King Abdullah of Jordan has told the US Congress that America must throw its weight behind an urgent drive to make peace in the Middle East.

Addressing representatives and senators in Washington, the king said the status quo could not be allowed to continue.

It "is pulling the region and the world towards greater danger... the cycle of crisis is spinning faster," he warned.

The king suggested a solution to the Israeli-Palestinian conflict was more urgent than the conflict in Iraq.

While Iraq was a source of concern, "the wellspring of regional division, the source of resentment and frustration... is the denial of justice and peace in Palestine".

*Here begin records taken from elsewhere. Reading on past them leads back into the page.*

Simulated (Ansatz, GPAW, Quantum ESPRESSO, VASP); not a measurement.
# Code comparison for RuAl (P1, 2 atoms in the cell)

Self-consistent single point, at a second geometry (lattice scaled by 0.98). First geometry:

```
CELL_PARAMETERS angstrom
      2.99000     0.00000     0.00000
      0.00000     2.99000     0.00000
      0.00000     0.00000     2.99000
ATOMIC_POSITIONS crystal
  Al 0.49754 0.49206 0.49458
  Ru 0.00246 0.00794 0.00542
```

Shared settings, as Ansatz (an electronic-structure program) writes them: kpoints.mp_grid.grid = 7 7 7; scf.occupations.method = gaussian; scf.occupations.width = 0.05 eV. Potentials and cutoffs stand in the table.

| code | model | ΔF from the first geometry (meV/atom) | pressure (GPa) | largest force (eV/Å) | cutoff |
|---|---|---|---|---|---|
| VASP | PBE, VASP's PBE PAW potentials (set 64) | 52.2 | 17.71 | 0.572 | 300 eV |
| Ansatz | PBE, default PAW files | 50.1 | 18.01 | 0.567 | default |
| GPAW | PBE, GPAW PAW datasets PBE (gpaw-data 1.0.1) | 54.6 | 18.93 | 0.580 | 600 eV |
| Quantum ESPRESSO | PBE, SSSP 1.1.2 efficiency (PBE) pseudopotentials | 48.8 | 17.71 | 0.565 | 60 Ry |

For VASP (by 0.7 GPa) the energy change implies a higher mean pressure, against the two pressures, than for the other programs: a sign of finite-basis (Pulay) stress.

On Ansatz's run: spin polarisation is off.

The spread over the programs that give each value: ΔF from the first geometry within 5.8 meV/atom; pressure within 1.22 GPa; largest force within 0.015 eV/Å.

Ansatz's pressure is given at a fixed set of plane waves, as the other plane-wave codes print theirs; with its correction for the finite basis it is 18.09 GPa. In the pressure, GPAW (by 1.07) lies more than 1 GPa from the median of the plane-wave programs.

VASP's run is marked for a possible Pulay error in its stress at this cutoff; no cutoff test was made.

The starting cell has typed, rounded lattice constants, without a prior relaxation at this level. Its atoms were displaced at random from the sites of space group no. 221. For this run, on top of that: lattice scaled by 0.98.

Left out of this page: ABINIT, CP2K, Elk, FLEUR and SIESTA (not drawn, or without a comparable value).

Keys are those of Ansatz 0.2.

"Sixty years of Palestinian dispossession, 40 years of occupation... have left a bitter legacy of disappointment and despair," he said.

We need all hands on deck
King Abdullah

The BBC's James Coomarasamy in Washington says King Abdullah came as an honoured guest, and an important US friend and ally in a volatile region.

His speech was couched in flattering terms, our correspondent says, but it was also designed as a wake-up call to Washington, an implicit criticism of its lack of engagement in the Israeli-Palestinian conflict.

He said there was now a "rare and historic moment of opportunity".

He called for support for a Saudi peace plan drawn up in 2002, which offered collective Arab recognition of Israel in return for a viable Palestinian state.

Hopes unfulfilled

But he said the US must move fast.

"Nothing can assert America's moral vision more clearly, nothing can reach the world's youth more directly than your leadership in a peace process that delivers results, not next year, not in five years, but this year," he said.

"We need all hands on deck. The international community, especially the US, must be engaged in moving the process forward."

King Abdullah was addressing a joint session of Congress for the first time, but in doing so followed in the footsteps of his father, King Hussein, who spoke in 1994 when, following the Oslo Peace Accords, there was optimism that the Arab-Israeli conflict could be resolved.

"With Israeli Prime Minister Yitzhak Rabin beside him, he spoke of a new vision for the Middle East. And their courageous work for peace received bipartisan support from your leaders," King Abdullah told US lawmakers.

"Thirteen years later, that work is still not completed. And until it is, we are all at risk."